Some of Kochavi’s critics claimed that his remarks extend Prime Minister Benjamin Netanyahu’s effort to undermine American policy on Iran. They also said that it’s not the most senior IDF officer’s place to lecture our closest ally, which annually gives the IDF $3.8 billion for defense purposes.
Others said that making Iran the center of attention – saying it’s a global problem, while neglecting topics such as civil society issues and the heated situation in the West Bank – is part of a campaign to increase the defense budget.
However, that kind of analysis is short-sighted and ignores the larger picture, former Air Defense Corps commander Brig.-Col. (ret.) Zvika Haimovich told The Jerusalem Post on Wednesday. Haimovich holds that Kochavi’s speech was just one point in a string of efforts to combat the Iranian attempt to develop a nuclear bomb.
“If we take this speech seriously – and we should take it seriously – this process did not start with the chief of staff’s speech, nor with the Obama administration agreement with the Iranians in 2015,” he said.
“This is a process of about a decade when the Iranians declared that they are starting a race toward a nuclear bomb.... I think that in light of the administration change in the US, there’s a peak [in this process], and we should do whatever it takes, whether it’s in diplomacy or in other measures, to make sure that the Iranian regime will not have a nuclear bomb,” he added.
Haimovich thinks that the discourse around a possible attack on Iran should be over two main things – what does Israel want to achieve, and how would such a move affect day-to-day life in Israel and its security.
When it comes to setting goals, Haimovich said that “thinking that an attack will completely destroy the Iranian nuclear plan is too ambitious. But we should aim to ask how long such a strike will delay Iran’s ability to get a nuclear weapon.”
Haimovich stressed that the discourse could be about whether complete destruction of Iran’s nuclear plans is feasible. Unlike past strikes against nuclear facilities in the region, such as the attack on the Osirak nuclear reactor in Iraq in 1981, which was one facility, the Iranian nuclear program is spread over several locations, and some facilities are well protected underground.
Such an attack would happen in waves, over a period of time. “It’s not one hit and we’re done, not in one day,” he said.
Regarding the impact on Israel’s security and daily life, Haimovich said that the question should be what will be Iran’s response and how it will impact the home front.
“I will be very surprised if Iran will not respond to such an attack – whether directly from Iran or from its proxies in the region, such as Hezbollah, Syria, or the Houthis of Yemen,” he said.
“I am sure that a response will come. And it will not be like anything we’ve seen so far – not like Operation Protective Edge and not like the Second Lebanon War.”
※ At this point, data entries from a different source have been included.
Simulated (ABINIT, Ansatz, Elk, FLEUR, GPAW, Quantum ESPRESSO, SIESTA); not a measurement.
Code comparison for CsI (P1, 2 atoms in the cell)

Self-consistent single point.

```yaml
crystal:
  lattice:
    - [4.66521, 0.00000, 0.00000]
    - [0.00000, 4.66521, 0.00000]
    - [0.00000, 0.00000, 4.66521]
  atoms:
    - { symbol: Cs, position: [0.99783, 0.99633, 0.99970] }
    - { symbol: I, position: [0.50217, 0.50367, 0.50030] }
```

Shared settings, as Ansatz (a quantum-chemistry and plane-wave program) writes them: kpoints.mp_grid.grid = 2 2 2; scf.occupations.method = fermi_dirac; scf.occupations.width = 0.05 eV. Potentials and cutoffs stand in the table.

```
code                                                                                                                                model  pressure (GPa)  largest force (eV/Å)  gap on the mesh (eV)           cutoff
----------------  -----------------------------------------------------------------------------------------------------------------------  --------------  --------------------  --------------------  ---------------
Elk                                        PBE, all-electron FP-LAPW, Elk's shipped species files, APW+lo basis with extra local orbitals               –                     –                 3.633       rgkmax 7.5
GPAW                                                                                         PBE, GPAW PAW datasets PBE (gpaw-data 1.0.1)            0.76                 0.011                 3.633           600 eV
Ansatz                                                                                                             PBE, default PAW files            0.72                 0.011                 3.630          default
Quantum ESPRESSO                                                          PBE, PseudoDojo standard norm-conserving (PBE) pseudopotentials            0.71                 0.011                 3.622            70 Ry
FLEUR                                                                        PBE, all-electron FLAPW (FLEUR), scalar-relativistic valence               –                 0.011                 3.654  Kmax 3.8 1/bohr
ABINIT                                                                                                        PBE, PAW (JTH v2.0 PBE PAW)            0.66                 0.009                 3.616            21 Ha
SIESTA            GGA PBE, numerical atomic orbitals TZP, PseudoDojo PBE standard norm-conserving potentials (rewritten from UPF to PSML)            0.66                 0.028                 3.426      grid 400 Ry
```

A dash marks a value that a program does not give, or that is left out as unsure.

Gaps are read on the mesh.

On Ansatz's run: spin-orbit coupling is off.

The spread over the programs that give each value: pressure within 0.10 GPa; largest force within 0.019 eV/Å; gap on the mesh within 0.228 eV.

Some have speculated that the delay in a major aircraft deal between Israel and the US due to an argument between the Defense and Finance ministries over payment methods is harming Israel’s readiness for such a scenario.
As part of the deal, the IAF is expected to receive new platforms, such as tankers, fighter jets, and helicopters.
Haimovich rejected the idea that the delay damages Israel’s readiness, saying that implementation of this deal will take around a decade.
“This is not about being ready tomorrow, or in a year from now,” he said.